Over the years, it has been noted that whistle blowing used as a tool of internal control, leads to a reduction of under-reporting of internal wrongdoings. Studies have shown that there is a direct correlation between ethics and whistleblowing and a person’s socio-cultural background and whistleblowing. As it relates to ethics, an individual will be more inclined to follow after morally accepted principles and report wrong doings, if she or he’s moral identity is high. According to Aquino & Reed, 2002, moral identity is the extent to which individuals consider themselves to be a moral person. Therefore, if a person’s moral identity is high, then that person will be quick to report instances of wrong doings. If the moral identity is low, then that person will not be so willing to report wrong doings. Chung et al. 2004, Paul and Townsend 1996, stated that a good internal whistle-blowing system will lead to the timely detection of fraud, permitting the company to correct the wrongdoing and minimise the costs of the fraud. It is further argued by Coram et al. 2008 that fraud has increased in recent years in terms of the frequency and costs, with employees and management being the greatest perpetrators. One way to mitigate against this is the implementation of an internal whistle-blowing system that complements the companies’ code of ethics as recommended by the Standards Australia 2003.

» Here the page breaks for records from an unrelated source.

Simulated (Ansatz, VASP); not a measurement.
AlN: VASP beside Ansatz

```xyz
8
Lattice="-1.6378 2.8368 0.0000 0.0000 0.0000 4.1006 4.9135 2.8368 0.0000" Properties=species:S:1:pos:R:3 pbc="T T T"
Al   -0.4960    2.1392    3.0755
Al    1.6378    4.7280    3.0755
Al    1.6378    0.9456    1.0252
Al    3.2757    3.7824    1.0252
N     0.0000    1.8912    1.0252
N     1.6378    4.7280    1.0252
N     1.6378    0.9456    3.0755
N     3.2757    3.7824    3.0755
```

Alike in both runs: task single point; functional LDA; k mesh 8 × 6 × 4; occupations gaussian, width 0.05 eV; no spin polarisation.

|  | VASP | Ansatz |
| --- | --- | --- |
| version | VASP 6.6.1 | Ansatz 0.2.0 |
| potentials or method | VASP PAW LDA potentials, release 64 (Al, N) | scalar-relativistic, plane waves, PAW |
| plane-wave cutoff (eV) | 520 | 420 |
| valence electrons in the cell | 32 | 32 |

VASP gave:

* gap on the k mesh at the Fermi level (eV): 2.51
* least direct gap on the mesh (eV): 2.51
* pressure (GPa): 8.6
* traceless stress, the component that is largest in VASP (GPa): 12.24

According to Bowden and Smythe 2009; Miceli et al. 2009; Paul and Townsend 1996, when employees are encouraged to act within the code of ethics, the safety and well-being of the organisation is increased, damage claims and legal regulation avoided, the satisfaction of employees increased which will foster greater work commitments and loyalty. Mayer, Aquino, Greenbaum, and Kuenzi (2012) found that ethical leadership reduces employees’ unethical behavior and conflict in a work group. Den Hartog and Belschak (2012) also showed that ethical leadership influences employee initiative as well as counterproductive work behavior. Therefore, adherence to the code of ethics must be from the top and then move downwards in organizations. According to Schultz et al. 1993, Brody et al. 1999, Patel 2003, understanding culturally embedded norms that will affect whether or not an individual participates and does not participate in whistleblowing can assist organizations in the design and maintenance of effective internal control environments globally. There are several behavioural theories that supports this issue. One such theory is the theory of reasoned action which states that a person’s behavioural intentions will predict a voluntary behaviour and that intentions are determined by subjective norms and one’s attitude towards the behaviour. Cialdini and Trost 1998 define subjective norms as an individual’s interpretation of the opinions of important others regarding the behaviour in question. In other words, an individual’s opinion who is held in high regard by another, will result in a particular behaviour or reaction, than someone of less importance. According to Cialdini and Trost, norms have the capacity to influence human actions because they make clear the behaviours that are expected of individuals by those in their social world.

Chiu and Hong 2007 stated that culture functionally enables group members to interpret and make sense of their world and experiences. It provides identity and values which drives an individual’s decision making process and social behaviour. As such, a corporation’s processes and policies that incorporates the influence of subjective norms and attitudes will be more effective in the utilisation of whistleblowing as a means of internal control. Whistleblowing thrives in an environment of inclusiveness and collectivism. Culture is defined as the ideas, customs, and social behaviour of a particular people or society, while socialisation is defined as the process of learning to behave in a way that is acceptable to society. We look at the impact culture and socialisation has on “blowing the whistle” in the organisation. According to (Richard G. Brody; John M. Coulter; Suming Lin) “Society continues to be concerned about the impact of ethics on decision making”, but we would need to go one step further and look closer at how culture, norms and how our socialisation from birth and throughout our adolescence and adult years helps to shape and impact our ethical and moral decisions to embrace a whistleblowing phenomenon.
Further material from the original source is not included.